Tailored protection measures must be practical in their enforcement and easy for the victim to live with. Victims’ concerns and fears in relation to proceedings should be a key factor in determining whether they need specific measures.

Once a victim’s needs have been identified, the next step is to put in place the appropriate protection or support; this is achieved through use of referral mechanisms and sharing assessment outcomes. Some European support organisations have much experience in providing victims with protection and support. They offer psychological and psychosocial support, primary legal aid and may cover victims’ court representation (attorneys-at-law) expenses, (safe) accommodation, psychotherapy, accompaniment during criminal proceedings, etc.[4]

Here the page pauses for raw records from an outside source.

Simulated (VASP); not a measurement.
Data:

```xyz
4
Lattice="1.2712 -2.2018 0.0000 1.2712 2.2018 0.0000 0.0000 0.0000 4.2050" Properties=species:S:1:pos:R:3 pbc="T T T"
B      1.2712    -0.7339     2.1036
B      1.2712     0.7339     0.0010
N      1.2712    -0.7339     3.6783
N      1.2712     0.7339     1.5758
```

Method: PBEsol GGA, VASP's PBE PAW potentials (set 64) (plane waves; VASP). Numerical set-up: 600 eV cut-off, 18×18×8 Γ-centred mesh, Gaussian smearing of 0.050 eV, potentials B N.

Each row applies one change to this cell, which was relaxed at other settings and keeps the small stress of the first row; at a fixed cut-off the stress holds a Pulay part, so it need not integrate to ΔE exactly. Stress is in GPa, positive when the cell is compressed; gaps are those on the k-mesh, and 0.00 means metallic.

Protection measures must be developed for each of the stages the victim encounters: such as during or after a trial/procedure. Police officers should conduct a risk assessment to determine whether a victim is in danger of intimidation or victimisation[5]. Investigations should establish whether contact between victims and the accused can be avoided in venues where both may be present as a result of victimisation.

A range of measures can be put in place to protect a victim while giving testimony in court or at the prosecutor’s office: visual contact between victims and defendants can be minimised before, during and after the giving of evidence by use of audio-visual communication technologies or by screening the victim in the courtroom; and unnecessary questions on the victim’s private life should be avoided. However, once the trial process is concluded, there may still be a need to protect the victim, witnesses, or other family members.


[1] Individual assessments should consider the personal characteristics of the victim such as age, gender and gender identity or expression, ethnicity, race, religion, sexual orientation, health, disability, residence status, communication difficulties, relationship to or dependence on the offender and previous experience of crime. They should also take into account the type or nature and circumstances of the crime such as whether it is a hate crime, a bias crime or a crime committed with a discriminatory motive, sexual violence, violence in a close relationship, whether the offender was in a position of control, whether the victim’s residence is in a high crime or gang dominated area, or whether the victim’s country of origin is not in the Member State where the crime was committed
[2] Directive 20212/29/EU of the European parliament and of the Council on Establishing minimum standards on the rights, support and protection of victims of crime, EU Strategy on victims’ rights (2020-2025), Model Guidance on Individual Needs Assessments of Hate Crime Victims developed by ODIHR; Directive 2011/36/EU of the European parliament and of the Council on preventing and combating trafficking in human beings and protecting its victims; VSE Handbook for implementation of legislation and best practice for victims of crime in Europe; Regulations (EU) no 606/2013 of the European parliament and of the Council on mutual recognition of protection measures in civil matters.
[3] Data protection is vital for the protection of victims’ privacy, health, and security. It aims to ensure that victims’ contact details and personal information, as well as information relating to the crime are not shared with anyone unauthorised to receive it. For instance, it is crucial that the names and addresses of victims of stalking and domestic abuse or of victims who have protected identities, are not accessible to the offender. Data protection and information security processes must ensure that this protection requirement is fulfilled.
[4] Handbook for implementation of legislation and best practice for victims of crime in Europe, Victim Support Europe.
[5] For instance, emergency barring orders, restraining orders or protection orders may be required during the investigation and should be available immediately without any undue financial or bureaucratic burdens being placed on the victim. If the suspect is released on bail, but there is still a risk that he/she might threaten, intimidate, or injure the victim or any associated witness, strict bail conditions should be set, for instance stating that the suspect/accused must not contact the victim or come within a certain distance from the victim’s work or home.